Finally, with a mile or so to go, we were back onto normal, undulating trail, and I was able to pick up the pace and try to pull a bit of time back and finish 71st, around 1/3 down the field.  I enjoyed the mini buffet at the end while cleaning my wounds and waiting for the results.  All told, a bit of fun, a bit of sun, and a race I may just go back and try to finish without hitting the deck.

Saturday, 17 November 2012

Shoe Review: Inov-8 F-Lite(tm) 230s - the new marathon road shoe?

On January 1st, 2012, I entered the Snowdonia Marathon.  A few weeks later, I bought a pair of Inov-8 Road-X(tm) 233s, with the intention of easing down another 3mm of heel drop in my road shoes.  With a spring full of trail racing, the 233s lasted longer than expected, with only around 400 miles on them as summer came to an end.  And then I looked at the course and the location again, and realised that I would never be able to blast down a wet, grassy, slippery, rainy trail in a shoe with virtually no traction on wet grass.  They would be great for 24.5 miles of the race, but the 1.5 miles where I intended to recover nearly all of the time I would lose on the final climb, so I needed to be certain of my footing.  What to do?
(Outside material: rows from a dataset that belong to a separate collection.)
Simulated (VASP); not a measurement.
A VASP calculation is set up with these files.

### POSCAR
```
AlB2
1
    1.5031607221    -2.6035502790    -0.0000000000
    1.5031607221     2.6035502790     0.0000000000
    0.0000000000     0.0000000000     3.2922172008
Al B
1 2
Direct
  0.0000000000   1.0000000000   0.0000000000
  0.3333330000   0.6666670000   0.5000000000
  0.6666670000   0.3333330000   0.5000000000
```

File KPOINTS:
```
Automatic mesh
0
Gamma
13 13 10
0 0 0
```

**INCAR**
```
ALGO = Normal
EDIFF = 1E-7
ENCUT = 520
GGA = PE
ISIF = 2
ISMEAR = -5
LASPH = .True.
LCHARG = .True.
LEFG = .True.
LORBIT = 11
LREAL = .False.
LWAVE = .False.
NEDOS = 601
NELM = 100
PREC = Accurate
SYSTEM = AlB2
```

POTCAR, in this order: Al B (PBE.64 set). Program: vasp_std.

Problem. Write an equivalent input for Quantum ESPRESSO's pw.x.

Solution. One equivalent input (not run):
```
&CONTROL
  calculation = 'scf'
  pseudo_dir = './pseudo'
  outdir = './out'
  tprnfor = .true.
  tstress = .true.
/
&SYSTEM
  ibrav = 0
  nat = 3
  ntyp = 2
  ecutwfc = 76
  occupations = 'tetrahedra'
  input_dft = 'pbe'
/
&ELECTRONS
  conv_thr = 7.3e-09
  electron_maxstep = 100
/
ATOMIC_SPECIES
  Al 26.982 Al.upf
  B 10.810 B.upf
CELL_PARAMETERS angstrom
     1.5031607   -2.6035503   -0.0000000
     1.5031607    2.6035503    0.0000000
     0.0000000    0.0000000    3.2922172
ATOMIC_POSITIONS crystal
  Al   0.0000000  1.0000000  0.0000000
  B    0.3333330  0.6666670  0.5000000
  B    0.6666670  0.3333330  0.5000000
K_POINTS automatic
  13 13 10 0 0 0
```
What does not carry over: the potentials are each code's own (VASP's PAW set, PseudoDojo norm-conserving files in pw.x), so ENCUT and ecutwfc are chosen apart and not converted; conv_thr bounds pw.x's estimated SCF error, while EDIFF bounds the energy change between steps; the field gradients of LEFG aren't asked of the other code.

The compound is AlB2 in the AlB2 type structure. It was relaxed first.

After searching for a low profile shoe with a bit of grip in a brand I could slip straight into, I opted to run my annual road marathon in trail shoes.  After all, I'd run almost all of my long runs during the year in trail shoes, so why not? That brings me to the F-Lite(tm) 230s.  The 230s are listed on Inov-8's website as a fitness shoe that's also designed for hard-pack trails and tarmac.  Oddly, though, they aren't listed among the Inov-8 road shoe range.  So, I checked with SouthLakesGuy on Twitter (he knows a bit about Inov-8s), and he confirmed they are great all-rounders.  I only had two concerns before they arrived - the outsole and the upper.

Comfy, close fit across the toes - no problems with the fit!
The F-Lite 230s are, strangely, heavier than the Road-X 233s which are half a size larger (249g size 9 vs 240g size 9.5).  Admittedly, the Road-X has had a bit more wear and is losing bits of fluff out of the heel padding, and the F-Lite is now holding a little bit of dirt in its tread, but the difference is a bit of a surprise, given Inov-8s numbering system.

The F-Lite sole is incredibly flexible, to the point where it felt like they would bend any direction my foot wanted to go.  When I wore them on a 21 mile practice run, it was like going out in my slippers - I could feel every bit of road.  To me, that's a good thing. It has a little bit of tread, in Inov-8's sticky rubber compound, but nothing overly agressive. So, the outsole passed the initial test.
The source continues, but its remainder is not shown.